How will this affect employment?
Many jobs will be threatened and disappear, but new jobs, particularly highly skilled ones, will be created. There have been several recent studies, including two by McKinsey on “The Disruptive Technologies” which found ‘the nature of work will change and millions of people will require new skills’.
A report for the World Economic Forum at Davos reviewed the challenges facing 15 leading economies and estimated that between 2015 and 2020, disruptive labour market changes would result in the loss of 7.1 million jobs – two-thirds of them in the administrative and office job family – and a total gain of just 2 million jobs spread across several smaller job families.
Andrew J Haldane, Chief Economist of The Bank of England, in a speech in November 2015 estimated that up to 15 million jobs are at risk of automation here in the UK. In the last three months several large and medium sized companies have announced job losses amounting to nearly 200,000. The British Retail Consortium has forecast there could be as many as 900,000 jobs lost in retail alone by 2025. The respected Wood Review of the Petroleum industry has forecast 45,000 more job losses in the North Sea. Since 2010 public sector employment in the UK has fallen by a million posts and a further decline is expected.

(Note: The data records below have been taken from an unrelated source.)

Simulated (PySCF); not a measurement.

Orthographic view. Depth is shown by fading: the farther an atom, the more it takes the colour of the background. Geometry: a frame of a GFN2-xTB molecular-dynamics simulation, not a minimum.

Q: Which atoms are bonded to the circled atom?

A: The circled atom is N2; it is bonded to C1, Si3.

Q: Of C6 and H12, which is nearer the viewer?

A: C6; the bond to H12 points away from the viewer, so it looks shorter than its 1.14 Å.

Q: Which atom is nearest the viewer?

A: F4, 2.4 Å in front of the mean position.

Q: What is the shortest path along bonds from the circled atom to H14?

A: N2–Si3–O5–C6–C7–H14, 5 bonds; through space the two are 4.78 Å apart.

All these reports talk about the hollowing out of the middle management. In this scenario highly qualified jobs are numerous and well paid. Low skill and low wage jobs, for example in social care, are similarly numerous but there will be a gap in the middle where skilled jobs used to be, particularly in manufacturing and general administration. Many of these middle income, middle range jobs were filled by graduates who had taken humanities subjects at university.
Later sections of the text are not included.